How to think about Quantum Mechanics—Part 1: Measurements are about bases

[This post was originally “Part 0”, but it’s been moved. Other parts in this series: 1,2,3,4,5,6.]

In an ideal world, the formalism that you use to describe a physical system is in a one-to-one correspondence with the physically distinct configurations of the system. But sometimes it can be useful to introduce additional descriptions, in which case it is very important to understand the unphysical over-counting (e.g., gauge freedom). A scalar potential V(x) is a very convenient way of representing the vector force field, F(x) = \partial V(x), but any constant shift in the potential, V(x) \to V(x) + V_0, yields forces and dynamics that are indistinguishable, and hence the value of the potential on an absolute scale is unphysical.

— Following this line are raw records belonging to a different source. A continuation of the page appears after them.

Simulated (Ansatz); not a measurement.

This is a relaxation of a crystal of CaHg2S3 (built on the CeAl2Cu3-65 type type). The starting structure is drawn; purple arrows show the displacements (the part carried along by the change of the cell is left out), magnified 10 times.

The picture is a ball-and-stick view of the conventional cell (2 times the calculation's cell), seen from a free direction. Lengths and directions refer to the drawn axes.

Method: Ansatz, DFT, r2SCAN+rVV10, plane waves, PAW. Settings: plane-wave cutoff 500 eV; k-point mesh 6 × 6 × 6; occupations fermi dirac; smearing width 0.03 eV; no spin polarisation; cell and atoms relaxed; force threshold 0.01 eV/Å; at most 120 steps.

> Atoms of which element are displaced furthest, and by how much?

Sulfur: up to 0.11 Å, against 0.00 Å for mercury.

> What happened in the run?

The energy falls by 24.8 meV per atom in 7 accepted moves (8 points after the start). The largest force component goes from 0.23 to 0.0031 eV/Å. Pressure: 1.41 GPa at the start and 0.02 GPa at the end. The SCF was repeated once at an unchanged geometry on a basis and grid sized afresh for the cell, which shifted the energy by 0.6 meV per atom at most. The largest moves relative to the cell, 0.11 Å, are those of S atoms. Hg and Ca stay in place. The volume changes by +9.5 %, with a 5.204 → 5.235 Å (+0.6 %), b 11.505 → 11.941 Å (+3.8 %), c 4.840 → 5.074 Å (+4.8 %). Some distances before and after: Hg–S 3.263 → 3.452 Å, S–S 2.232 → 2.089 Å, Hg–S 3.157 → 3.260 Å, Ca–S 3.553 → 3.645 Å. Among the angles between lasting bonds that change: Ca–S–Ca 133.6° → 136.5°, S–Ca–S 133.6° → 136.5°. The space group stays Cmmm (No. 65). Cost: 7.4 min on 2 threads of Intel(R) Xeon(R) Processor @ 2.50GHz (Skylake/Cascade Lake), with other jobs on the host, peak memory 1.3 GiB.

One often hears that a quantum experiment measures an observable, but this is wrong, or very misleading, because it vastly over-counts the physically distinct sorts of measurements that are possible. It is much more precise to say that a given apparatus, with a given setting, simultaneously measures all observables with the same eigenvectors. More compactly, an apparatus measures an orthogonal basis – not an observable.We can also allow for the measured observable to be degenerate, in which case the apparatus simultaneously measures all observables with the same degenerate eigenspaces. To be abstract, you could say it measures a commuting subalgebra, with the nondegenerate case corresponding to the subalgebra having maximum dimensionality (i.e., the same number of dimensions as the Hilbert space). Commuting subalgebras with maximum dimension are in one-to-one correspondence with orthonormal bases, modulo multiplying the vectors by pure phases. a   You can probably start to see this by just noting that there’s no actual, physical difference between measuring X and X^3; the apparatus that would perform the two measurements are identical.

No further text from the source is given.